How is the Standard Error and the Unbiased Estimate of the Variance Related?

2.8k Views Asked by At

I am going through a statistics textbook and there are two similar formula's that I cannot seem to grasp, one under the "Sampling Error" section and the other under the "Unbiased Estimator" section.

One says that ${ \sigma }_{ x }=\frac { \sigma }{ \sqrt { n } }$. The other one says that ${ { S }_{ n-1 } }^{ 2 }=\left( \frac { n }{ n-1 } \right) { { S }_{ n } }^{ 2 }$. Is ${ \sigma }_{ x }$ somehow related to ${ { S }_{ n-1 } }^{ 2 }$ or are they totally unrelated concepts?

1

There are 1 best solutions below

1
On BEST ANSWER

The short answer is that $$E[S_{n-1}^2] = n\sigma_{x}^2$$


A slightly longer answer involves considering a sample $X_1,X_2,...,X_n$ drawn from a population with mean $\mu$ and variance $\sigma^2$. In most sampling situations, both $\mu$ and $\sigma^2$ are unknown and are typically estimated by $\bar X$ and $S_{n-1}^2$, respectively where $$\bar X = \frac1n \sum_1^nX_i$$and $$S_{n-1}^2 = \frac 1{n-1} \sum_1^n(X_i - \bar X)^2$$ $\bar X$ and $S_{n-1}^2$ are respectively chosen as estimators of $\mu$ and $\sigma^2$ because they are unbiased - that is they have expected values equal to the things that they are estimating. In other words $E[\bar X] = \mu$ and $E[S_{n-1}^2] = \sigma^2$

Although $\bar X$ (the sample mean) is an unbiased estimator of $\mu$, any estimate derived from a sample mean is still only an estimate and if a different sample had been drawn a different estimate would have been obtained. Because of this, it is reasonable to want to know how much variability there is in estimates based on $\bar X$ and one measure of this is provided by $Var[\bar X]$, the variance of $\bar X$, which is given by$$Var[\bar X] = \frac{\sigma^2}n$$

The left hand side of this expression is, in the notation of your textbook, simply $\sigma_x^2$ so, taking square roots, the expression leads directly to your text's result that $\sigma_x = \sigma/\sqrt{n}$. Alternatively this can be re-written as $n\sigma_x^2 = \sigma^2$ and, as already noted, this latter has a right hand side equal to $E[S_{n-1}^2]$ leading to the result stated as the short answer.

To answer your question in words $\sigma_x$ and $S_{n-1}^2$ are related and they are related through the unknown variance $\sigma^2$.
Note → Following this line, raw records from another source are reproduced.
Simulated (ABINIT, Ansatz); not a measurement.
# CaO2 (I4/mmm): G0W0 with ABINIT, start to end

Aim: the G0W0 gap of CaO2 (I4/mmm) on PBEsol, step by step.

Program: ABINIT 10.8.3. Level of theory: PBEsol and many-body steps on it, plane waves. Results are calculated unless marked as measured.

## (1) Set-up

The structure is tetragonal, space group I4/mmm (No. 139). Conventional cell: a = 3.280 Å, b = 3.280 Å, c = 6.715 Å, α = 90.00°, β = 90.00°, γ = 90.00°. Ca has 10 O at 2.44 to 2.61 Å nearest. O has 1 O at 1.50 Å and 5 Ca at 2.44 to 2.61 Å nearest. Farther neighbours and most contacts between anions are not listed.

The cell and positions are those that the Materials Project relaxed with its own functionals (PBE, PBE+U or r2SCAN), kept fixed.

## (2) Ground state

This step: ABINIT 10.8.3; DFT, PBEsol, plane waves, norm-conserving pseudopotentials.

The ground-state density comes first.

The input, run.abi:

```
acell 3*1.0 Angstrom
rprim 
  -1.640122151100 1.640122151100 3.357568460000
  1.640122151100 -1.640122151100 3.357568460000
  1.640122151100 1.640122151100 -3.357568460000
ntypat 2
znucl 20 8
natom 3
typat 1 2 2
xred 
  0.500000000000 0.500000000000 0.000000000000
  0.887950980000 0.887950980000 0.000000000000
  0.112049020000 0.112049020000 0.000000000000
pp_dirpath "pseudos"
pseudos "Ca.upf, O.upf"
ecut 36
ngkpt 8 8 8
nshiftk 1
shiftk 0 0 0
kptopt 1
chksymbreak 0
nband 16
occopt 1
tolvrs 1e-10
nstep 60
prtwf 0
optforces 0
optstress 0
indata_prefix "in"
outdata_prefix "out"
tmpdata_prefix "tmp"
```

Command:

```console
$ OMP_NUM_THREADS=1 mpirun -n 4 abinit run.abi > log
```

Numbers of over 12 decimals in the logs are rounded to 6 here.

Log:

Although not directly related to your question, you also mention $S_n^2$. This is given by $$S_n^2 = \frac 1n \sum_1^n(X_i - \bar X)^2$$ and it should be fairly apparent how a comparison of the expressions for $S_{n-1}^2$ and $S_n^2$ leads to your text's result that $S_{n-1}^2 = \frac n{n-1}S_n^2$.

Intuitively, perhaps, $S_n^2$ might seem to be a better choice as an estimator of $\sigma^2$ than $S_{n-1}^2$ which, with its $n-1$ divisor seems, at first sight, a bit counter-intuitive. $S_{n-1}^2$ turns out to be the better choice because $\mu$ is unknown. If $\mu$ were known, it would be possible to use sample statistics based on $\sum(X_i - \mu)^2$. However, because (generally) $\mu$ is unknown, it is replaced by $\bar X$ and sample statistics for estimating $\sigma^2$ are instead based on $\sum(X_i - \bar X)^2$. The expected values of these two statistics are subtly different.For the former $E[\sum_1^n(X_i - \mu)^2] = n\sigma^2$ whilst for the latter $E[\sum_1^n(X_i - \bar X)^2] =(n-1)\sigma^2$.

It is the latter result that leads to $S_{n-1}^2$ being an unbiased estimator for the unknown variance $\sigma^2$ (and $S_n^2$ being biased). So the choice of the statistic with the $n-1$ divisor (i.e. $S_{n-1}^2$) being favoured over the $n$ divisor version (i.e. $S_n^2$) depends on $\mu$ being unknown. If $\mu$ were known then it would be possible to construct alternative statistics, say $T_{n-1}^2$ and $T_n^2$ where $$T_{n-1}^2 = \frac 1{n-1}\sum_1^n(X_i - \mu)^2$$ and $$T_n^2 = \frac 1n\sum_1^n(X_i - \mu)^2$$ and, in this case, it would be $T_n^2$ (the statistic with a divisor of n) that would provide the unbiased estimator of $\sigma^2$ and so would be the preferred choice.

Calculating the various expected values noted or implied in the sections above is not onerous but it does require some knowledge of the various "rules" for expected values such as $E[cX] = cE[X]$, $E[X + Y] = E[X] + E[Y]$, $E[XY] = E[X]E[Y]$ (for independent $X$,$Y$) and, of course, $Var[X] = E[(X - E[X])^2]$.